By adapting American sculptor Claes Oldenburg’s “I Am for an Art…” into a pre-meal prayer, Rosefeldt turns its ardent embracing of all forms into a joke. Bespectacled and reverent, Blanchett prays, “I am for art that is put on and taken off like pants, which develops holes like socks, which is eaten like a piece of pie, or abandoned with great contempt like a piece of shit.” And the towheaded boys playing her sons giggle unchecked as their mother uses a dirty word in prayer. Similarly, the eyerolls of her bored husband mock the length of Oldenburg’s manifesto, and undercut its earnestness and vulnerability, even as it’s chopped dramatically to a more manageable bite-size version.
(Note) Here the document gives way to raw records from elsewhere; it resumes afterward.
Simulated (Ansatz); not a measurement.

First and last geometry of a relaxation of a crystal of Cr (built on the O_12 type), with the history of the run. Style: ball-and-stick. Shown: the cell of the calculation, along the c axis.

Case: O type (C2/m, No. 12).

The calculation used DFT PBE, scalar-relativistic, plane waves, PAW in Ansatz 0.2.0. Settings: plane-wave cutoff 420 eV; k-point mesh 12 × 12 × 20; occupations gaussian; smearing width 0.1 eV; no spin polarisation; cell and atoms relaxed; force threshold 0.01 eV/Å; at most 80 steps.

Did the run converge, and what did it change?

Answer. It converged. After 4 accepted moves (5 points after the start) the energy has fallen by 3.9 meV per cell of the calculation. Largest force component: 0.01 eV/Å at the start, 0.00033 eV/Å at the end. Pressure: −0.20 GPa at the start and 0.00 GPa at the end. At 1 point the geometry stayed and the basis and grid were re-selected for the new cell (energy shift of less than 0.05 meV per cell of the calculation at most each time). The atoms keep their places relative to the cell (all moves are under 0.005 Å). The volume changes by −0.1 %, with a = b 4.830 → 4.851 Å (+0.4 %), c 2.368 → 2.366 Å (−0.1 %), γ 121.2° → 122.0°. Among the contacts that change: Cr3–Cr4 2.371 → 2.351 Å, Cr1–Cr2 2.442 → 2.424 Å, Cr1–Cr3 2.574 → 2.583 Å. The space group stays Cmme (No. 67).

Similarly, the Dada Manifesto drew spurts of laughter from the movie’s audience as Blanchett’s widow—divinely cinched in a snug dress of mourning and matching netted veil—delivered it as if a vengeful threat against those who led her to this place of overlooking a dead loved one. Without context, these thoughtful discussions of life and art are cast to the wind to cause confusion and spark giggles. They are ripped from their intentions, insight, and wisdom and made just another monologue to be dressed up with swooning crane shots across decrepit modern ruins of abandoned factories, or schoolyards of children frolicking in slow-motion, having escaped the precise rules put forth by Dogme filmmakers about lighting, diegetic music, and directorial credit. And so these manifestos are treated like the ultimate erudite inside joke, sneered at even as they are facetiously admired.
It was only those manifestos I had read before that I could even catch onto as Rosefeldt pitches his project from one setting to the next, careening from a posh dinner party, to a humble blue-collar breakfast of beans on toast, to the strange sea creature-inspired dance number overseen by a Norma Desmond-looking choreographer. The words of these world-changing manifestos are lost amid the whir of industrial machinery, the derisive laughter of children, and the film’s experimental aesthetic that refuses to let audiences lock in. And so I am confused.
How does Rosefeldt spend so much time crafting an art installation and film meant to explore the manifesto and by extension the very goal of art, only to undercut manifestos in every instance?
I wondered if perhaps the point of having one actress take on a slew of different roles and different manifestos was an attempt to show how these high-minded things impact humanity no matter their circumstance or privilege. That art is not only a thing for the art house and the museum, but also for the everyman (or everywoman). But honestly, I think that’s me giving this film more credit than it deserves. This experimental film refuses to be accessible. Instead of introducing broader audiences to manifestos in a setting inviting and evocative, it distances by chopping up these speeches into a senseless montage without apparent arc or flow. And if Rosefeldt’s casting choice meant to speak to art impacting all people, well that statement can hardly be pulled off by one white woman, even one as talented as Blanchett.
Admittedly, I’ve never been much for experimental film. To call it not my cup of tea, well, let’s just say I’d rather endure another Unicorn Frappuccino. But having friends who wildly sung the praises of Rosefeldt’s museum installation, and being a massive admirer of Blanchett, I gave Manifesto a go, again and again. With each new section, I tried to sink in and engage, enjoy, ponder. But no. Still, this genre does not speak to me. As the film went on, I could not connect. Instead, I grew increasingly frustrated at the form that willfully separated manifesto from context, writer from performance, and purpose from intent.
Perhaps as an installation, the freedom to travel from one manifesto setup to another would have felt more whole and less reductive, less glib, to me. I kick myself now for missing its New York bow. But as it stands, Manifesto the film—on its own—felt esoteric and smug, mocking art while singing its praises and preaching to a choir all bedecked with matching smug smirks.